Where does cultural appropriation come from?
The term cultural appropriation emerged in academic literature as early as the 1960s as a tool used to critique colonialism and its effects. The term gradually moved from scholarly jargon into online social-justice activism. It jumped into the mainstream by 2013 as exemplified, for instance, by a popular Huffington Post article critiquing Katy Perry’s indiscriminate incorporation of East-Asian cultural imagery into a “geisha-themed” performance.
As a result, opponents of cultural appropriation naturally began to pop up, declaring that people were being oversensitive, ridiculous, or even that they were promoting segregation. This naturally sparked debates, spreading the term even more.
Another factor that popularized cultural appropriation is people’s increasing willingness to call out the problematic behavior of high-profile people, such as Selena Gomez when she wore a bindi outside of its religious context.
Halloween is also a time when discussion about the issue is cyclically reignited, as people sometimes dress up as racial stereotypes (e.g., white college students wearing Native American headdresses at parties).
Who uses cultural appropriation?
Cultural appropriation is a word that’s still used in academia to discuss the practice as it exists in a theoretical framework. Academic works tend to deal with its morality and any issues that arise out of the practice, especially on a wider, more global level. It also deals with race relations in regards to power imbalances from the aftermath of aggressive colonialism.
As a tool in the social-justice arsenal, people use the term cultural appropriation critically and prescriptively, choosing to label the behavior of others as being culturally appropriative. The term itself is often present in circles dedicated to social justice as a means of starting a dialogue and talking about why an action someone did was wrong. This often happens when a celebrity or a piece of media is found to have culturally-offensive content. The offending party is called out by others in an attempt to get them to acknowledge it, but to also allow bystanders to learn from it. The ultimate goal is to raise awareness and to prevent future, similar instances of the behavior.

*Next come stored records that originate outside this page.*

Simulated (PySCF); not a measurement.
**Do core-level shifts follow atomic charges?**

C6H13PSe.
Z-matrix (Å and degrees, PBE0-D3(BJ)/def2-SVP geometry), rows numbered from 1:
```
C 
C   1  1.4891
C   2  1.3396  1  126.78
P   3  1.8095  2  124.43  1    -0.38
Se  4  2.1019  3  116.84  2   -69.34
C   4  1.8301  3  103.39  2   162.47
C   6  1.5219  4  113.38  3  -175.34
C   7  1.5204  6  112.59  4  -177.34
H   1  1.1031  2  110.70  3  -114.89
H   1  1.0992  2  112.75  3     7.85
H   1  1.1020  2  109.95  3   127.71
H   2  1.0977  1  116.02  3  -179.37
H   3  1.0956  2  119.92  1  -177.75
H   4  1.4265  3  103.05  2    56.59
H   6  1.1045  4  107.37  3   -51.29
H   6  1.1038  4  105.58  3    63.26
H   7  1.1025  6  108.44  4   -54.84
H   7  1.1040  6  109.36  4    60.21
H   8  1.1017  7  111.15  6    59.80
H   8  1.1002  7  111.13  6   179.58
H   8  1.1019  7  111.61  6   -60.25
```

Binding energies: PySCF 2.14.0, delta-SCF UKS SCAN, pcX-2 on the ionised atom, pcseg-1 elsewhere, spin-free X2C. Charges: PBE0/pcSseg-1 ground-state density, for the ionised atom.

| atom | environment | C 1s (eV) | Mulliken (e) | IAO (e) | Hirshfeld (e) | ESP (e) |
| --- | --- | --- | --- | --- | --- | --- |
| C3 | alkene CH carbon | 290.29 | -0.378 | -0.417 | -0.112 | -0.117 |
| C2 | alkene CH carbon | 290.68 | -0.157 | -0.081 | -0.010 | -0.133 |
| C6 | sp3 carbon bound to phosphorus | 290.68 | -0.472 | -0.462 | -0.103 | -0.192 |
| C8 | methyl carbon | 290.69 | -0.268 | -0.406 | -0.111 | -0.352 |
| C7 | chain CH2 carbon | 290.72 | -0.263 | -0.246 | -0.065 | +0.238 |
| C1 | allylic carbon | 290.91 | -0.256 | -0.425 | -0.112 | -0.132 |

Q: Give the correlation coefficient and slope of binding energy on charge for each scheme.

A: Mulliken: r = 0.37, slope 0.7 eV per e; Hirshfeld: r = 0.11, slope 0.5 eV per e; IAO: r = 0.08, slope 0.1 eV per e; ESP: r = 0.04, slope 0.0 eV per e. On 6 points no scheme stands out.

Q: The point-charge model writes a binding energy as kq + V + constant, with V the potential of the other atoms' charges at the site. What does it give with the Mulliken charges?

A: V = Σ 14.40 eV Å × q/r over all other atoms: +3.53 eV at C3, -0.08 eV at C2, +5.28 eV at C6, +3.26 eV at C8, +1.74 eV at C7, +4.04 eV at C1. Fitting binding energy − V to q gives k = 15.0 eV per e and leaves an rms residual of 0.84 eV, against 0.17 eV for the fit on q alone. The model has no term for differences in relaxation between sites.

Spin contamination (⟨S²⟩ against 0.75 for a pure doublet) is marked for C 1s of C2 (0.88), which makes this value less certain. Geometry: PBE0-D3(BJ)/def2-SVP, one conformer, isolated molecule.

Because of the more recent misuse of the term, counter-critics may use the term mockingly, thinking it too politically correct and that SJWs (social-justice warriors) use it for everything. For example, one such critic says “Attention Social Justice Warriors: Please Stop Writing! It’s Cultural Appropriation!” They state that the Sumerians first invented writing and, therefore, it belonged to them, making every modern person guilty of cultural appropriation. This speaks to their belief that activists overuse and overextend the word. One argument is that not sharing cultures and experiences begets less understanding and appreciation for them.
At the beach and this white girl has cornrows & a henna tattoo of a dreamcatcher. It's a cultural appropriation medley.
@lia_c_hagen, August, 2017
Many forms of yoga cultural appropriation are subtle; they involve knowingly glamorizing a cultural practice but rationalizing it as harmless and fun.
Rina Deshpande, Self, October, 2017
At Reed College, a small liberal-arts school in Portland, Oregon, a 39-year-old Saturday Night Live skit recently caused an uproar over cultural appropriation.